‘Thank God, I was captured by the Taliban — and not by the Americans!'

In Sri Lanka on a brief visit, journalist Yvonne Ridley who famously spent ten days in captivity in Afghanistan during the Taliban regime talks to Smriti Daniel

When they caught her on the wrong side of the Pakistan-Afghan border, the Taliban thought Yvonne Ridley was a US spy. The Twin Towers had just come down and war was brewing… this was not the best time to be arrested for hanging around with a camera sans a visa.

Yvonne Ridley: "Don't confuse cultural practices with Islam” - Pix by Bertie Mendis

As the journalist for the British newspaper, Sunday Express, looked execution in the face, it was all but impossible to imagine walking out with life and limb intact. But she did, and her account of her imprisonment was to forever change the world's perception of the 'most evil, brutal regime' on the planet.

Ten days in the hands of the Taliban

Yvonne's tale begins on September 11, 2001, when she watched in horror as the first plane slammed into the World Trade Centre in New York. "The United States was a country at war with an unseen enemy," she remembers, describing the chaos that reigned in the aftermath of the attack. Within hours Yvonne not only had an assignment, she had a destination. The journalist knew Afghanistan was a war waiting to happen.

Having arrived in neighbouring Pakistan, she applied to the Taliban embassy for a visa and was refused. That left only one option - the burka. In disguise, Yvonne and her guides slipped over the border and into Afghanistan. Having slipped in, slipping out proved to be near impossible. When her guides suggested they use an old smugglers' route, Yvonne imagining herself "darting from tree to tree", said yes. They had only a short way to left to go when exhausted, she accepted a ride on a donkey.
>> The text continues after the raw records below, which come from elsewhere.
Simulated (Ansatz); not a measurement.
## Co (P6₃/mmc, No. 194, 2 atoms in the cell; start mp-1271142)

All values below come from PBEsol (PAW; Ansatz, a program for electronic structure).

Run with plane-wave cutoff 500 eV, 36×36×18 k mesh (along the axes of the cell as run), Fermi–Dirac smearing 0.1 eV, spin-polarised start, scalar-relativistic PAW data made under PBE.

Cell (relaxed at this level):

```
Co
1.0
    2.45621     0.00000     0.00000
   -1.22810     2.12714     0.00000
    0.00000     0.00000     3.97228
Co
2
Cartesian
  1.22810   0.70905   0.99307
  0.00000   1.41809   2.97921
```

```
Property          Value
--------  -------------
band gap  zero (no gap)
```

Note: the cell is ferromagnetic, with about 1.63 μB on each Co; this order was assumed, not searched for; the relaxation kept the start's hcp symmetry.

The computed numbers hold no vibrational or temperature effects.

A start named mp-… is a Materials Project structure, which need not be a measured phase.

She had barely mounted the donkey, when it bolted -- with a shrieking Yvonne clinging for dear life on its back. As fate would have it, "the one piece of equipment I had with me, my camera which I had hidden in the folds of my burka slipped out right into the full view of a passing Taliban soldier." Needless to say, Yvonne was in very deep trouble. She spent the next six days as a prisoner in the intelligence headquarters in Jalalabad, before she was taken to a Kabul prison. Every day she would wake, expecting this day to be the one where they tortured then executed the American spy. Despite her fear, Yvonne seemed unable to cower in a corner. Instead she describes herself as "the prisoner from hell".

"I spat at them and was rude and refused to eat…they treated me with kindness and I treated them with contempt."

Towards the end of her stay, Yvonne found herself neck deep in a diplomatic rumpus involving no less a personage than the Deputy Foreign Minister of Afghanistan. When one of the male jailers told her to take her washed, wet undergarments off the drying line, Yvonne flatly refused. The result: The Taliban's Deputy Foreign Minister was called in to mediate. The problem, it turned out was that her underwear was in full view of soldiers’ quarters. "The minister said, 'Look, if they see those things they will have impure thoughts'."
Struck by the absurdity, Yvonne remembers thinking, "Afghanistan was about to be bombed by the most powerful country in the world and all they were concerned about was my big, flappy, black knickers."

She adds, "I realised that the US doesn't have to bomb the Taliban — just fly in a regiment of women waving their underwear and they will all run off."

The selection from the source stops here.